Jumping the Fence
Updated: Sep 1, 2017
It's been almost three months to the day since I left my job as a partner in a law firm. This time off has been longer than either of my maternity leaves and the last time I hadn't worked this long was the first year of law school, almost 14 years ago. Of course I still have a "job". I have a newly minted 4 year old and an almost two year old at home, for whom I am the primary caretaker. I also do most of the house and yard work, so those are jobs in a sense, but no one is paying me, so it seems they don't count. Currently, though, I'm sitting at a Culver's on the south side of Chicago, slightly ill from the ice cream I just ate, emailing Vermont roofers and sending my husband lists of items we need to order from Amazon for our new house in Vermont. Culver's has become my "remote" office when our babysitter is over, as the kids are like a couple of bloodhounds that can smell me within 100 yards, and so I can't get anything done at the house when they're in it. The ice cream is just an added bonus/curse.
We're moving to Vermont in May 2018. This was all my idea, and while I'm still partially in love with it, most nights I toss and turn with doubt. You see, before we decided to move, Boris and I were running your standard fairly successful upper middle class household in Chicago. We had one baby, with one on the way, he ran a successful post-production film company with two partners and I was a partner in a small litigation law firm. We owned (and currently own) a lovely brick home built in 1924,with plenty of charm and room, and were starting to build relationships with our neighbors. With our second baby approaching, though, I was lonely. We had no immediate family within two hours of us and most of our close friends from college and early adulthood had fled the city for a simpler life. Both of our commutes were long and neither of us were in love with our careers. So, I started to question, why exactly were we staying in Chicago. Neither of us had a good answer for that question, except that we loved our house and had good, stable jobs. This is certainly enough for plenty of people and sometimes I feel there is something wrong with me that it doesn't feel like enough. Now that we had real live baby that was growing by the minute, we both became daunted by the education choices that were going to be thrust upon us by the time our first child was 4. Would we try to test our kids into public magnet schools or send them to the neighborhood school whose reputation was slowly slipping? We could go the private Catholic route, but we're not Catholic and of course there's a price tag with that. Also, once we started down the private school path, we would be tied to our jobs simply to afford our kids' education. Boris and I both attended public school from kindergarten through high school, and both my parents are retired public school teachers, so this just didn't sit right with us.
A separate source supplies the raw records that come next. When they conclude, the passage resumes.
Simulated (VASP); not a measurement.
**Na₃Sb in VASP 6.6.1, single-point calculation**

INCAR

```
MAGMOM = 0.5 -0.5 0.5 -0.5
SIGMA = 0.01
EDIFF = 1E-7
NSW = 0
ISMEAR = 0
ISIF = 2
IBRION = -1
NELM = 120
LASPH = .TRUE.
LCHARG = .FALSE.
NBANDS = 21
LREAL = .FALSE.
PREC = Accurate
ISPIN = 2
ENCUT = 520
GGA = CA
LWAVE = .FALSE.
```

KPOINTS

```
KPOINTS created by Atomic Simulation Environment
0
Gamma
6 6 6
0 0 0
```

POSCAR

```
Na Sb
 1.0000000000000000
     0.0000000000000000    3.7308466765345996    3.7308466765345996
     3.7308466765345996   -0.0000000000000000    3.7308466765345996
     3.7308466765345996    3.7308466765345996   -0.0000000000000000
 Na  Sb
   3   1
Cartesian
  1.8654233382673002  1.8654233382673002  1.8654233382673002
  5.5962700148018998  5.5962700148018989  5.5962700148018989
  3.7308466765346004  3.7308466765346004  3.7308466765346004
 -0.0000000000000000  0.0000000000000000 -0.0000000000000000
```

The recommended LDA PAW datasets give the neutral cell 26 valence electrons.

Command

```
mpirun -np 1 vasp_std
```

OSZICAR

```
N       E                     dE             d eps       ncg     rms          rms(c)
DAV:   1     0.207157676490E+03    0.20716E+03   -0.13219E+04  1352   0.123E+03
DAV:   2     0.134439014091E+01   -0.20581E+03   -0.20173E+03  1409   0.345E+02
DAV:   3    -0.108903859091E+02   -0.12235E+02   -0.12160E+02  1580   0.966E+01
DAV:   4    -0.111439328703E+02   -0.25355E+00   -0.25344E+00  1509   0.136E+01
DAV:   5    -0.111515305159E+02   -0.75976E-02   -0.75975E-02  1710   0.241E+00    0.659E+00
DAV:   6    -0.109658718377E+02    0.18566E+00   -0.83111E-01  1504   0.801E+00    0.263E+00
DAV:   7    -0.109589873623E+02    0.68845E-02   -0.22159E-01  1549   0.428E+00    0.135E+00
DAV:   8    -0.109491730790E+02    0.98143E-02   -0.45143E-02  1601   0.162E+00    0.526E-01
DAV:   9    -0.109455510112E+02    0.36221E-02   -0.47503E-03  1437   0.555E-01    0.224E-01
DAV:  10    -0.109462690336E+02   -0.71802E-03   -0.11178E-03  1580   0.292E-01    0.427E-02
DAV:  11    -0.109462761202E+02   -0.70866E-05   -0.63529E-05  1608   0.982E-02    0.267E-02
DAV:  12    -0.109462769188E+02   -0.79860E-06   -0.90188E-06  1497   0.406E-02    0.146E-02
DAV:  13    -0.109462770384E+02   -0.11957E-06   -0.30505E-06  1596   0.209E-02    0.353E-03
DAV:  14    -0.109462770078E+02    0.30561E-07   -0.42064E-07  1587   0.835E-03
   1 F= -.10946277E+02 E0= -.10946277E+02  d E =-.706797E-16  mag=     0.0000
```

To get to the point, here's where we landed - homes in Vermont with a fair amount of land were substantially more affordable than a similar house in Chicago, and of course there is no land to be found here unless you want to commute two hours to the city. Also, my sister lives 15 minutes outside of Burlington with her three kids, which are close in age to my own. Next, public schools in Vermont are better than those in Chicago and there's no testing in anywhere, you simply go to the school closest to where you live. Finally, given the money we'll save on school tuition and the lower cost of living, Boris can pursue a career in home renovations and I have more flexibility to decide whether to continue practicing law or perhaps take another career path.
That means, on August 15th we'll be closing on an old (as in built in 1900) farmhouse set on 22 acres. When I say this house needs some work, what I mean is, when other people have looked at this house they have run the other way (and we did the first time we saw it, but that's another post). We won't be moving until May of next year though, so in the meantime I'll be home with the kids, trying to get our house ready to sell, and Boris is in the process of doing some major renovations on our house (which I'll also share in the future) to make it more attractive to potential buyers and also to hone his renovation skills.
The real question that keeps me up at night though is, will this make us any happier? Will a life that is eventually "simpler" be any more fulfilling, or should we have stuck to our office jobs and just done more yoga?